Ramirent growth slows but sticks with positive outlook

By Murray Pollok09 August 2012

Ramirent's growth slowed during the second quarter of the year, with a 4.9% increase in like-for-like sales in the second quarter compared to the 12.4% growth in the first.

Sales and profitability improved at its Nordic businesses and in East Europe (Russia, Baltic States and Ukraine), but Ramirent reported an almost 20% fall in sales at its Europe central area (Poland, Hungary, Czech Republic and Slovakia), where demand in construction and industrial sectors fell.

Ramirent has not changed its guidance for the full year, with net sales and profits before taxes both expected to improve over 2011. Overall sales for the quarter were up 13.5% to €169.7 million, with EBIT profits (earnings before interest and tax) up 47% to €22.7 million.

Magnus Rosén, Ramirent's chief executive officer, said that the first half year that had "progressed well" but that the Europe Central figures were unsatisfactory; "Actions have been and will be taken to restructure operations to improve cost efficiencies and synergies across the four countries Poland, Czech Republic, Slovakia and Hungary."

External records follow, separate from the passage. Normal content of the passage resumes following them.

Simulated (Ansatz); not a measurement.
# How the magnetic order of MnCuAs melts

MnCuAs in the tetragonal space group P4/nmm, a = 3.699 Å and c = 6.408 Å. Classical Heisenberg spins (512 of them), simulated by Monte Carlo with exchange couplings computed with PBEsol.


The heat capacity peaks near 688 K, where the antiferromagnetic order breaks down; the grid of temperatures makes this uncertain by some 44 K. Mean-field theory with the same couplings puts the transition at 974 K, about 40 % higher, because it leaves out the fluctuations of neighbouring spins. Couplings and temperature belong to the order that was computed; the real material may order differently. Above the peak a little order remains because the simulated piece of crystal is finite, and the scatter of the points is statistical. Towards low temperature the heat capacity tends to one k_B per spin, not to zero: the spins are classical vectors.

Mr Rosén said market uncertainty meant that visibility remained low, "so we maintain a high preparedness to manage changes in market conditions. Our priority is operating on cautious capital expenditure, strict cost control and on maintaining a strong balance sheet."

Gross capital expenditure on fleet in the first half of the year was €59.6 million, compared to €76.5 million in the same period last year.

The most profitable businesses during the second quarter were Finland and Sweden followed by Norway and Europe East.